Collective interdependence. Applying systems thinking to decentralized smart energy systems for accelerated neighbourhood level circularity

With the Anthropocene epoch causing massive environmental shifts, natural resources are being depleted at a faster rate than ever. Countries all over the world are setting ambitious goals in the domains of climate change, energy and circularity transitions on a national and city level. The concept of smart cities is also gaining momentum with cities adopting digital ways of achieving the same, some even scaling down to the neighbourhood scale. The Netherlands has been working on neighbourhood level circular projects extensively as well, however, mostly from the perspective of managing waste or water and not energy. Although energy itself is transitional in nature, energy systems in a neighbourhood also influence circularity systemically. This research takes a multi- disciplinary systems perspective towards neighbourhood circularity and energy systems by studying about the impact of the development and implementation of decentralized smart energy systems on neighbourhood circularity, thus aiming to have an integrated approach towards energy and circularity. Using the case of Schoonschip, an ambitious circular neighbourhood in Amsterdam, this explains the conditions (drivers and barriers) under which the development and implementation of DSES accelerate neighbourhood level circularity and simultaneously fill the literature gap in assessing neighbourhood level circularity.

The study took a two way approach with firstly conducting a literature review to set the theoretical foundation to gain insights on neighbourhood circularity and the conditions for DSES development such as technological, economic/market, institutional/policy, political, socio-cultural and environmental conditions and their connections to circularity. Based on the conceptual framework formed from it, the indicators deduced are tested against Schoonschip neighbourhood. Taking a predominantly qualitative approach, interviews were conducted and a survey along with content analysis was also done to support the findings.

The results from that showed that Schoonschip is doing well in circularity, with high scores in ‘innovation’ and ‘environment and GHG emissions’ but scored relatively lower in ‘circular input’ and ‘circular activities’, however, with all four of them still being on the positive side. An interconnection among these indicators was also established through systems mapping. A big contribution of DSES was observed from technological, socio-cultural and institutional conditions. Technological conditions have a direct impact on Schoonschip’s circularity. Socio-cultural conditions share a direct as well as indirect impact, influencing circularity through knowledge, participation and willingness. These factors are also accelerated by technological conditions enabling co-producing, sharing and informing. The institutional conditions played an equal role in facilitating other conditions such as environmental and economic conditions to pull of an advanced social, technical and economic innovation such as DSES, thus also reinforcing the systemic connection between the conditions.
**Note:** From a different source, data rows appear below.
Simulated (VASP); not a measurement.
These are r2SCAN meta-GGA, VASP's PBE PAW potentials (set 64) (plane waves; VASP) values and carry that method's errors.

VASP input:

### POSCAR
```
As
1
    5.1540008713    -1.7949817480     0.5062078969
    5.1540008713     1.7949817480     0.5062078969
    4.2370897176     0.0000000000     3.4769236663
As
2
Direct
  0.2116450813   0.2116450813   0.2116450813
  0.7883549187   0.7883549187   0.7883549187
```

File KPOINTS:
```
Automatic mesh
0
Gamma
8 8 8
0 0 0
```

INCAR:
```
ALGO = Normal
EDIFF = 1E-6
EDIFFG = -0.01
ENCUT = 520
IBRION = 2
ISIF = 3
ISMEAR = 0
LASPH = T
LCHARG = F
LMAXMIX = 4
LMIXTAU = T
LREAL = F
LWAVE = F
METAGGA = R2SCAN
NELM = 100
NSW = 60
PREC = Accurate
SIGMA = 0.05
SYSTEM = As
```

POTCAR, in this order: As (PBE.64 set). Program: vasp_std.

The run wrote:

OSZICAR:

Overall, Schoonschip exhibits a societal role in circularity, showing how technologies, specifically DSES can help support living as a community. The study proved that circularity in urban areas incorporates a major social aspect dealing with people’s habits, daily practices and lifestyle, thus starting from the lowest scale of consumer and going on to building design (meso) and finally the neighbourhood as a whole. The barriers deduced from the data analysis further guided in providing recommendation to improve the circularity of Schoonschip through technological, socio-cultural, economic, environmental and institutional improvements. On a broader scale, policy coordination, consideration of legal frameworks on a neighbourhood scale for more innovation as well as flexibility in institutional systems was presented as a way forward.